Just like the economy, Cincinnati's theater scene runs in cycles. Ten years ago, summer was full of theater choices: UC's College-Conservatory of Music entertained us with new or seldom-seen shows at Hot Summer Nights and the Cincinnati Playhouse offered interesting fare. Those series dried up for budgetary reasons about five years ago, but suddenly summer theater has burst forth again.
Last weekend, we had four new productions to choose from in addition to New Stage Collective's Jerry Springer: The Opera, which opened in late June, and Commonwealth Theatre Company at NKU, where a dinner-theater production of Forever Plaid wraps up on Sunday.
Know Theatre recently premiered What's the Point? (through Aug. 12), a new musical revue. Cincinnati Shakespeare Company opened its production of a contemporary classic comedy, Neil Simon's Barefoot in the Park (through Aug. 10), a hit from 1963. A group of ambitious college students calling themselves Transit Five continue their third season with a new musical, Edges (through Saturday), about evolving from adolescents to adults. Jersey Productions has presented tried-and-true musicals for three summers; this year the company has migrated from Covington's Carnegie Center to the Aronoff for West Side Story (through Saturday at the Jarson-Kaplan Theater).
Edges is reviewed here and West Side Story is reviewed here, and both companies offer more in August: Transit Five stages Caryl Churchill's Cloud Tectonics Aug. 7-16, while Jersey presents Nunsense Aug. 8-17.
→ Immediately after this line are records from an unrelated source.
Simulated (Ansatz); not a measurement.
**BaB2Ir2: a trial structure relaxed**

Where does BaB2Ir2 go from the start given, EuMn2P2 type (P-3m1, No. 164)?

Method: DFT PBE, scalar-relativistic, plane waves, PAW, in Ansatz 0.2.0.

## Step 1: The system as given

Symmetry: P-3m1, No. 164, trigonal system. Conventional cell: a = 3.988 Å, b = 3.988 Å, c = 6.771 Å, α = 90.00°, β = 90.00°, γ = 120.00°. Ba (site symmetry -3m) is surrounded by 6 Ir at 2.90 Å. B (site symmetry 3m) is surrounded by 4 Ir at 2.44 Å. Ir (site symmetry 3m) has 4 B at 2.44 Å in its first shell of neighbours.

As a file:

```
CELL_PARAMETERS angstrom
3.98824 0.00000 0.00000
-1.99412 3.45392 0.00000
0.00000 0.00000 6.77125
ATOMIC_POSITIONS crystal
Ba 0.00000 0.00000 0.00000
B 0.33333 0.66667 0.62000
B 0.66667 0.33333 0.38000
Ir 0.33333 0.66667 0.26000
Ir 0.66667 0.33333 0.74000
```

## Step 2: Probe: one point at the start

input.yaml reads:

Don't forget about the steady series of offerings by the granddaddy of local theater companies, the Showboat Majestic, in its 85th season of entertainment. The current production of the classic comedy Cheaper by the Dozen closes this weekend; it's followed by Pete 'n' Keely (Aug. 6-24), a kitschy spoof of a 1968 TV variety show. Landmark Productions, which manages the "boat," also makes things happen at the Covedale Performing Arts Center, including the Cincinnati Young People's Theatre, now in its 26th season. This summer's show, which begins this weekend and features high school kids from all over the area, is The Pajama Game (through Aug. 3).
In a few weeks, The Carnegie Center will present Agatha Christie's venerable hit mystery, The Mousetrap (Aug. 15-31) at its lovely Otto M. Budig Theatre. If that's not enough, many community theaters have mid-summer productions. For instance, the Drama Workshop is presenting Steven Dietz's probing drama Fiction this weekend and next at the recently opened Madisonville Arts Center. Mariemont Players' Nobody's Perfect, a comedy, finishes its run on Saturday.
Our national economy might be struggling, but our local theater scene is a bull market. Most shows are affordable and don't require long drives, so you'll preserve your precious tank of $4/gallon gas. Look at CityBeat's onstage listings for details, pick a show that appeals and order a ticket. You'll be amazed by what you see.